Published 2019-10-29, 09:43 a/m

The price of nickel has run up to a five-year high of late, defying softness in the rest of the base metal complex.

The reasons are both simple and complicated. The price of nickel doubled in two years, from US$4 per pound in August 2017 to US$8 per pound a few weeks ago. The reasons:

· Robust demand. Nickel is primarily used to make stainless steel. And despite slowing growth, stainless steel demand keeps marching up.

In the first half of 2019, for instance, Chinese stainless-steel production was up 8.5% year over year. (As the chart suggests, forecasts predict softening of demand in the current quarter.)

· China makes most of the world’s stainless steel. And China gets the nickel for that steel from its own mines as well as mines in Indonesia and the Philippines, many of which produce a low-grade, high-impurity ore called nickel pig iron (NPI). NPI production has ballooned over the last decade, enough that as of 2020 the world will get more of its nickel from NPI than from conventional nickel ores. However, this reliance on NPI brings with it a few problems.

· Indonesia will implement a ban on nickel ore exports at the start of 2020. This has been in the works for some time but until a few months ago the ban was not scheduled to take effect until 2022. Indonesia produces roughly ~12% of global supply, so this ban is significant. The idea is to push the development of domestic smelters, which would keep more of the resource upside in country versus exporting raw ore. This is in the works – the country already has 11 nickel smelters and 25 more are planned or under construction – so Indonesian nickel supplies should slide in the near term but recover within about three years. However, the smelters in China that relied on Indonesia’s nickel pig iron (NPI) ore will have to find feed elsewhere; the main candidate is the Philippines, where ore is generally lower grade. The only other option is to upgrade to processing Class I ores. Either move would increase costs overall, which supports a higher nickel price.

Batteries. Eighty percent of the world’s nickel goes into stainless steel, so steel certainly drives the market. But many of the batteries that power laptops, electric vehicles, phones, and even power grids require nickel. This has transformed nickel from a one trick pony to a two trick market – and if electric cars take off then nickel’s battery market will take off right alongside. Right now batteries consume 5% of global nickel but demand is rising rapidly and is expected to reach 8% by 2020. Vice-president of market analysis and economics for BHP, Dr. Huw McKay, says he sees a future where batteries and stainless steel become “equally important” nickel consumers. Global nickel demand currently sits around 2 million tonnes per annum; it is expected to grow to 6 million tonnes per annum by 2035 with batteries accounting for almost half of demand growth.

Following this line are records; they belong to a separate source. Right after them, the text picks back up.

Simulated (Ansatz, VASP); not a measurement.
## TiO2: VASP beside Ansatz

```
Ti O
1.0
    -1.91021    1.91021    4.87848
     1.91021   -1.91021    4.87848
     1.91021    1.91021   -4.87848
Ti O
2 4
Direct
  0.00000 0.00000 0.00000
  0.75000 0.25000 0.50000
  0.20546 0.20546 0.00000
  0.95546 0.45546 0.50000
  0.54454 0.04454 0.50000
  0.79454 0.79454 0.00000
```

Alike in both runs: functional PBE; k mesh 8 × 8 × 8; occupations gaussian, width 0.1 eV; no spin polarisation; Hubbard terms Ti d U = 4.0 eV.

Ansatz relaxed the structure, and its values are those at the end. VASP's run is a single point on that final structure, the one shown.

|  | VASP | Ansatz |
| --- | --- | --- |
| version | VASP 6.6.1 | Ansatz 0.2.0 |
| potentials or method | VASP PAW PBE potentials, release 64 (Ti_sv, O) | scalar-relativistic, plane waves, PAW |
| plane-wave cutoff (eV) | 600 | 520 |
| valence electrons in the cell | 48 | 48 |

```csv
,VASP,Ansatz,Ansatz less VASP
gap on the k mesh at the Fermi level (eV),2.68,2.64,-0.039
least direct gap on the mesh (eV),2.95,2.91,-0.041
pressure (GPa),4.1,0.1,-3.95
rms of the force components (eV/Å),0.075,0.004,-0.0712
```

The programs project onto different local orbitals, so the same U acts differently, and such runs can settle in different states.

In addition, batteries cannot use nickel from NPI, as impurities are too high, so the battery factor has divided the nickel market into two parts – high purity Class I nickel and lower purity Class II. All of this has two important effects: it is bringing energy metal investors into the nickel space and it is underlining that NPI, which has been the dominant source of nickel growth for the last 10-plus years, will not solve the nickel supply gap going forward.

To address that second point and boost production of Class I nickel, China is developing several mines tapping into nickel laterite deposits. Nickel laterite is easy to mine but very difficult to process, requiring high pressure acid leaching (HPAL). Most analysts are highly skeptical that China’s planned HPAL facilities will come online anywhere near their projected timelines or budgets, as these facilities are notoriously difficult and expensive.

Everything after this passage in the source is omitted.